Yeddung Dhaura, an area in Forde where archaeological artefacts of Aboriginal heritage have been found, was also provisionally registered.
The nomination for the site, behind the Parkwood egg farm, was submitted on behalf of the Ginninderry Aboriginal Advisory Group, which will now be involved in work to find a new name for the site in the language of traditional custodians.
Caroline Hughes, a Ngunnawal traditional custodian and member of the Heritage Council, said the naming of places was important part of recognition and reconciliation.
"Our language is the key to all our relationships and how we interact with each other. It is the salient ingredient to spirituality, lore, law and retaining our cultural identity and connection to Country," Ms Hughes said.
"For the Aboriginal community, the registration of these two places is a step closer to acknowledging that this land is ancient, and its features, waterways and cultural landmarks have always had names."
Heritage Council chair Dr Kenneth Heffernan said the ACT's Aboriginal heritage stretched back at least 25,000 years and the council was pleased to increase protection and recognition of Aboriginal places.
"These places are important in the collective memory of Aboriginal people, especially the association with corroborees and the connection with the cultural landscape," Dr Heffernan said.
"Corroborees were special community events for Aboriginal people and the memory of the Ginninderra Creek Corroboree Ground has endured in collective conscious."
"The importance of the place also relates to the fact that it is a node embedded within a broader associative cultural landscape. This represents cultural interpretations associated with the movements of Aboriginal people along pathways and songlines and the associated cultural interpretation of landscape features," the council's decision said.

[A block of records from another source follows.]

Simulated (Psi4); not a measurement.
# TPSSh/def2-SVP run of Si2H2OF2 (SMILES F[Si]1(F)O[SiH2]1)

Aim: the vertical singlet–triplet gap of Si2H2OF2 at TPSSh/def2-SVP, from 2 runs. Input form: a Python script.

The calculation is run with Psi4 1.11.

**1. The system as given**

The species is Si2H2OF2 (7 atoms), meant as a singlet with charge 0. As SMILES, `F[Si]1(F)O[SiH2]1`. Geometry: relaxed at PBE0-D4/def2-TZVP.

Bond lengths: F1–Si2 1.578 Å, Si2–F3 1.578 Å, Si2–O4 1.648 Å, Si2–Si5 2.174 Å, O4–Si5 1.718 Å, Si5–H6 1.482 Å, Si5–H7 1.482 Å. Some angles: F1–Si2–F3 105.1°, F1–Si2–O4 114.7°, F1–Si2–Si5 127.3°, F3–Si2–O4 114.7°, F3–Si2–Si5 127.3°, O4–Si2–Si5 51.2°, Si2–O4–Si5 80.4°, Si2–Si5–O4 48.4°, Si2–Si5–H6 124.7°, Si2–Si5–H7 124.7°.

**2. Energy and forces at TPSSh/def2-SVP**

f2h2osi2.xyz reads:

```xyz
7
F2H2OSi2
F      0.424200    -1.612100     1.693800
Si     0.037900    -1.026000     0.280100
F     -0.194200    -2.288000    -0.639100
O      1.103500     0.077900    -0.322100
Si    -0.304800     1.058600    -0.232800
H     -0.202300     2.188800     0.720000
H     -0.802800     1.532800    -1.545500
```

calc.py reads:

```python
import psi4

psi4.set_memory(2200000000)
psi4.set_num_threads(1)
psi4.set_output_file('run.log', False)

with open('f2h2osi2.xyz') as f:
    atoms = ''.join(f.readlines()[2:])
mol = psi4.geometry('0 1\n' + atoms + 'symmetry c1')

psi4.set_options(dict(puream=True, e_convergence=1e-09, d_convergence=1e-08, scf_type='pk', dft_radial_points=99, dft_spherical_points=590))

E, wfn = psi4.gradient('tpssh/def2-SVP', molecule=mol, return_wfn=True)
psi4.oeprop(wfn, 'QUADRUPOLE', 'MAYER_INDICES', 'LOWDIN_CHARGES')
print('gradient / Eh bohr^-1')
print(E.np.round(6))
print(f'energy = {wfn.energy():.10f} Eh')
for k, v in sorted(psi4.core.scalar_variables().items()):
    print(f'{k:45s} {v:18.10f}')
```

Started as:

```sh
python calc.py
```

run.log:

Yeddung Dhuara, also on Ginninderra Creek, is a camp site which the Heritage Council found to have one of the highest concentrations of excavated stone artefacts in the ACT.
"Aboriginal peoples returned to this place on multiple occasions possibly using it as an itinerant campsite when collecting resources and moving in the cultural corridor along Ginninderra Creek pathway nearby," the council's provisional registration says.
Public consultation on the provisional registration of Yeddung Dhaura is open until June 29.